DL: Let’s talk about gear. What do you take traveling with you? What are your favorite lenses?
SS: We both shoot with Canon gear. It's great to have the same systems because we can share and we can take more gear with us when we travel because there are two of us. We usually have, along with our camera bodies, everything from a 15 mm fisheye up to at least our 300 or 400 mm telephoto lenses. Sometimes I bring my Canon 500 mm, which is one of my favorite lenses in the world, but it's definitely a beast to lug around. Holly's favorite lens most of the time is her 24 -105. Although it is an F/4 and not a 2.8, the extra reach and the fact that it has an image stabilizer is a game changer for travel photography. I guess that's a favorite lens for both of us because we use it so much for our photography. I also use my 14 mm quite often as I am a huge super wide angle lover. We also both love the 70-200 f/2.8. The sharpness and yumminess of that lens is priceless. I also take my GPS, lightning trigger, cable releases, sensor cleaning stuff, flashes, reflectors, diffusers, and usually a lot more. We both really need to travel light but I hate when I forget to bring a particular lens or something. We usually tailor our gear to each trip, trying to figure out what we do and don't need. Checklists are great for travel photography, before and during your trips.
DL: What are your goals for photography and what do you struggle with in your photographic process?
SS: For both of us, a big goal really is to venture out and capture more of this amazing world. We want to create art that we are proud of and that people take notice of. Creating things that people remember is definitely important to us and we don't want to do the same thing as everyone else is doing. I think what we're doing is working because we do get a lot of notice and it really makes it all worthwhile. We are doing what we love and others seem to like it as well and we really couldn't ask for anything more.

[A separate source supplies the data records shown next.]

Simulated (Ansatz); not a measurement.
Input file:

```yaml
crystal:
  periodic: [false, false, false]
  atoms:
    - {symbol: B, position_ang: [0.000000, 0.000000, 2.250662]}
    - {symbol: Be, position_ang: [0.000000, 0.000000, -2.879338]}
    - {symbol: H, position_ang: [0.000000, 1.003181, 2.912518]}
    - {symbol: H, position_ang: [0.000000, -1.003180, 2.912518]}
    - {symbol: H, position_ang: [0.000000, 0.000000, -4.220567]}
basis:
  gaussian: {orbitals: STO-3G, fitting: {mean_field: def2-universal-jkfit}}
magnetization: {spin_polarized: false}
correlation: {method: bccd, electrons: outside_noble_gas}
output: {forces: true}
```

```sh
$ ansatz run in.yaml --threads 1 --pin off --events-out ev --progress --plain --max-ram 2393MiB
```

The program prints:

HK: For Scott, his love for teaching is a huge part of what drives him and I think he will help others with photography for as long as he lives. That is part of what drew me to him: watching him teach, his passion for photography, and willingness to help others. Now, I get to help others with their photography and that means the world to me. I never thought I would ever be in that position but it's a pretty great feeling to be able to help others create better images.
DL: Tell us the story of your favorite photograph
HK: The photograph that is one of our favorites but also was the most intense to capture involved having 18 monks lined up in rows, praying, while holding tea lights in their hands. We were in a monastery in Yangon, the capital of Burma, and the hours and hours of preparation were so intense and thought out. Scott had a vision that involved a dark monastery with monks’ faces only lit by candlelight, with them looking down at the candles: a very moody and special moment. Scouting out the location, dealing with the Monkmasters, working with 18 of the most adorable little monks in their gorgeous saffron robes, working in almost pitch black and trying to get them all posed just how he envisioned was something that I will never forget. Just trying to find the tea lights somewhere in the city was a mission in itself. But choreographing the entire scene in this amazing monastery with all of the older monks watching and wondering what we were doing really was one of the most special moments either of us have ever had in our lives. Scott has said that it was probably the hardest project that he has ever undertaken, and the results were definitely worth it. We both ended up with some of the most beautiful and compelling images we have ever done. The image is hanging up in our living room and we get to relive that amazing memory every day. There really is nothing else like photography. Nothing!